Why Moraware is the best place to work: part 2

Aug 29, 2018 | Moraware Team

At the beginning of 2018, we added three more folks to the Moraware team. And, we’re planning to grow the company more this year.

“Moraware is great because my time is spent doing impactful work. I speak with business owners about their companies and get to learn about the real issues they face daily. Our products directly improve their businesses and make their lives better. Plus, I love working with super smart, motivated and interesting people.”

Eric, Sales

As one of the owners of Moraware, this is incredibly emotionally satisfying. When Ted and I started the company in 2003, we never imagined the level of growth and success that’s come to pass. I’m also humbled by the responsibility to our customers and our team.

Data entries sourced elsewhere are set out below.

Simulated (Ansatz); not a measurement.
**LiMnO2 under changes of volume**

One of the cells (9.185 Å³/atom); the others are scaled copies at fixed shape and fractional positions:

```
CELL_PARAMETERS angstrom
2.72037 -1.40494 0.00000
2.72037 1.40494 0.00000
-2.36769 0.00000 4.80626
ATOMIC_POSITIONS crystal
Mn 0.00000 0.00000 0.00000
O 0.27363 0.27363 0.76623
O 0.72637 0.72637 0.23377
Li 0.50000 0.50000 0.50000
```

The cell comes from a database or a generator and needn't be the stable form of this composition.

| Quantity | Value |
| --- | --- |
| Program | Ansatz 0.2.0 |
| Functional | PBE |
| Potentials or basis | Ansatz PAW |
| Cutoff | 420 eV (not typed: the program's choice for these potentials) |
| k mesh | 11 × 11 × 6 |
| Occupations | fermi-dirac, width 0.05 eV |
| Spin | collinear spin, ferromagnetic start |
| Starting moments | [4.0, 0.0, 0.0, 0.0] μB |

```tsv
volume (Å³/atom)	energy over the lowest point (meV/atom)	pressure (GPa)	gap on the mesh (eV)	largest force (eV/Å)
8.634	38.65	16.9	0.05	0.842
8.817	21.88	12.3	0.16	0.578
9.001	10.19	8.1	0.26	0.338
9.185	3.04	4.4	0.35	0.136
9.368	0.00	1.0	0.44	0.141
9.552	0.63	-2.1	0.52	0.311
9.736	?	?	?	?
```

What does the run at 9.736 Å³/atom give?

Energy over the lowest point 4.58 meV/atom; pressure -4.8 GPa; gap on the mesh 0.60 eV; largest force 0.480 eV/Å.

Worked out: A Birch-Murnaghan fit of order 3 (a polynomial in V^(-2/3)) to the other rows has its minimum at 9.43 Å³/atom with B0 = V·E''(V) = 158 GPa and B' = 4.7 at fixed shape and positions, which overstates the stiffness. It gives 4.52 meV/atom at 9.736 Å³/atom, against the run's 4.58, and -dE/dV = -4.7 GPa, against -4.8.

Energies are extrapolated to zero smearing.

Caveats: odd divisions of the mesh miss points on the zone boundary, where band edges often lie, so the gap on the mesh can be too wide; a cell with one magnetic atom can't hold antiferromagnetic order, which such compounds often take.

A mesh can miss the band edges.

It feels like it’s worth a series of blogs posts to reflect on what we do well and the kind of people that are thriving here. One of those things is making sure everyone at Moraware understands our “guiding principles”.

The Guiding Principles

Moraware is entirely self-funded through organic growth without any investors or debt. What that means is that we get to choose our destiny. Because nobody else gets to tell us what to do, we use guiding principles to make sure we’re on the right track.

We want to balance increasing revenue, increasing profit, and increasing quality of life for everyone at Moraware.

Increasing revenue and profit are pretty obvious and easy to measure. Those are the economic engines that let us stay in business and have a buffer in case the economy gets worse or we want to invest more heavily in expanding our business.

The reason we look at both revenue and profit is that we don’t plan on growing at all costs. We’ve been running this business since 2003, and we’re in it for the long haul. At this point, we don’t want to “risk it all” in order to pursue our next big opportunity. That means that although we keep growing at a nice pace, from the inside the changes look pretty small in any given month.

Quality of Life

But… quality of life is a little tougher to pin down. Quality of life means different things to different people. It might be getting paid more, and that’s a huge part of why we all work. But, that’s not the only factor that’s important.

Depending on who you are, you might be motivated by having more autonomy over a project, doing more meaningful work, having fun coworkers, and a million other things. Quality of life in all of those ways is as important as the money stuff, and we have to keep a close eye on it.

Because quality of life is so core to our company, it’s everyone’s responsibility to make sure we’re thinking about how to keep improving it in a systematic way. Recently, that’s been trying to reduce some of the administrative work for our team (boring stuff like billing) through automation. We’ve also worked on making our roles and jobs more clear so that you know that you’re working on the right thing.

Plus, as a company we have a generous profit-sharing plan. We want everyone to think about this company as if they’re an owner, and sharing in the profits helps confirm that philosophy.

Keep improving the guiding principles

When revenue, profit, and quality of life are improving, then we know we’re succeeding. If one of them goes down, we should try to trace it to a reason (for example, hiring a new employee will reduce profit, economic downturn might reduce revenue, crisis might reduce quality of life temporarily, etc.)

Sometimes one of those might less than perfect, but long-term we want balance.